Definition
Backpropagation (short for “backward propagation of errors”) is the algorithm that trains neural networks. After the network makes a prediction and a loss function measures how wrong it was, backpropagation computes how much each of the network’s weights contributed to that error. It does this by applying the chain rule of calculus to propagate gradients backwards from the output to every parameter, so each weight can be nudged in the direction that reduces the loss.
The forward and backward pass
Training proceeds in two phases:
- Forward pass — input data flows through the network layer by layer to produce a prediction, and intermediate values are cached along the way.
- Backward pass — starting from the loss at the output, backpropagation works backwards through each layer, computing the gradient of the loss with respect to that layer’s inputs and weights.

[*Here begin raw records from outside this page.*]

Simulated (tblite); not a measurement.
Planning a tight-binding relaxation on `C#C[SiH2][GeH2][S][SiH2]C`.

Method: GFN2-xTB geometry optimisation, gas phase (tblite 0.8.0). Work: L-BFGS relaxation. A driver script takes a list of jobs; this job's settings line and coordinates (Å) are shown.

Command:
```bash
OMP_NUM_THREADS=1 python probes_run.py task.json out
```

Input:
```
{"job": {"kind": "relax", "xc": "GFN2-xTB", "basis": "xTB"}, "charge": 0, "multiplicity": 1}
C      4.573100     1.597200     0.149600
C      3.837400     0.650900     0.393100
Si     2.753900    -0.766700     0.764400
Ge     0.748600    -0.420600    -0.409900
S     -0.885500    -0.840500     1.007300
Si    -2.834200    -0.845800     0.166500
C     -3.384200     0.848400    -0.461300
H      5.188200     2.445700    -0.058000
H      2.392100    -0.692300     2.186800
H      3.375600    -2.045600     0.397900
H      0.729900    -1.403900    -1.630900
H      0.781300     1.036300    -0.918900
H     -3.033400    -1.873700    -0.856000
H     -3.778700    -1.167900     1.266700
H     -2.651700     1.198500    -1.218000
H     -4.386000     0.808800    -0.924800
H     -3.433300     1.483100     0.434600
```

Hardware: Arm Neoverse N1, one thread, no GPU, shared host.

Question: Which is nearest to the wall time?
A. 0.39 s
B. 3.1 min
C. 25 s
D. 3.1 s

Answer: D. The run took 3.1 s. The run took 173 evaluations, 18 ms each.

Because a neural network is a deep chain of nested functions, the chain rule lets the gradient at one layer be expressed in terms of the gradient at the next layer, multiplied by a local derivative. This is why error “flows backwards”.
Why it is efficient
A naive approach would recompute derivatives independently for every weight, which is hopelessly expensive in a network with billions of parameters. Backpropagation instead treats the network as a computational graph and reuses the intermediate values from the forward pass, computing every gradient in roughly the cost of one extra forward pass. This dynamic-programming insight is what makes training large models practical.
Backpropagation vs gradient descent
These two are often confused but play distinct roles. Backpropagation computes the gradients; gradient descent uses them to update the weights, typically by subtracting a small fraction (the learning rate) of each gradient. In a single training step you run a forward pass, run backpropagation to get gradients, then apply a gradient-descent update.
Why it matters
Backpropagation is the engine behind essentially all deep learning. Every modern model — from image classifiers to large language models — is trained by repeatedly running backpropagation over batches of data. Understanding it clarifies why issues like vanishing or exploding gradients arise and why choices such as activation functions and normalisation matter so much for training deep networks.